In September, Donald Trump told women: "I will be your protector." This didn't go over so well with the ladies. Quite a few feel they do not need to be protected by a man, especially not this man. Younger women, college-educated women and single women, in particular, tend to chafe at the idea of their requiring a man to protect them, especially a man who has been found liable in court for committing sexual assault against one woman and has been accused of it by many other women.

It's not that women lack anxiety. Many of them are anxious about many things—their lives and their position in society, for example. But what they are worried about is not what Trump wants them to be worried about. He wants them to be scared of criminal immigrants. Instead they are scared that their rights to abortion, IVF, and contraception may be taken from them by Trump and the Republicans. He dismisses these fears as unrealistic and wants them to be afraid of what he tells them to be afraid of. Many women see this as paternalistic and patronizing.

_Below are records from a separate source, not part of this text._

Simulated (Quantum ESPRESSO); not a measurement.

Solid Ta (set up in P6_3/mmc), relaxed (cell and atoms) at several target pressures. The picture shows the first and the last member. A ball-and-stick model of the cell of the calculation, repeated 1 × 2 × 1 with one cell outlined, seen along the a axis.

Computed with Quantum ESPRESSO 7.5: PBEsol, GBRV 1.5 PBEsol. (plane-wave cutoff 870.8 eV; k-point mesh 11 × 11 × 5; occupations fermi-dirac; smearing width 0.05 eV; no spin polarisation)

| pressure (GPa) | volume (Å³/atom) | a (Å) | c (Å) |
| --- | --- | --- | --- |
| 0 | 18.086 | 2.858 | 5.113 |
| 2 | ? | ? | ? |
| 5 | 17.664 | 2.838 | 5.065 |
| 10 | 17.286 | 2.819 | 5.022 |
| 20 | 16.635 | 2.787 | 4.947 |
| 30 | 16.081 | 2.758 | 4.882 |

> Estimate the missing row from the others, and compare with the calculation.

At his convention, Trump surrounded himself with hypermasculine people like pro wrestler Hulk Hogan and Ultimate Fighting Championship CEO Dana White, who has been filmed hitting his wife. Many women see Trump as trying to protect them by restoring the patriarchy in its full 1950s glory and moving gender roles back 75 years. Back in the 1950s, one of the most popular TV shows was Father Knows Best, in which a kindly father faced problems in his family, but in the end he always saved the day. Republican voters are on board with this. An Ipsos survey has shown that a majority of Republican men and Republican women agree with the statement: "Traditional family structures, with a wage-earning father and homemaking mother, best equip children to succeed." In another poll, nearly half of Republicans (and 60% of evangelicals) agreed with the statement: "In a truly Christian family, the husband is the head of the household and his wife submits to his leadership." Harris gets this, which is why her slogan is: "We're not going back."

Trump's attempt to protect women might catch on a little with older, married women who don't like all the changes in the country since the 1950s. Some of them like the idea of being protected by a man. But when Trump talks about "protection" to younger women (and, of course, many older women), they hear "control," and they don't want to have Trump control their lives. Whether Trump will pick up more votes among older married working-class women who were on the fence than he will lose among younger women who were at least open to him because prices used to be lower is unknowable at this point, but we don't like his odds. (V)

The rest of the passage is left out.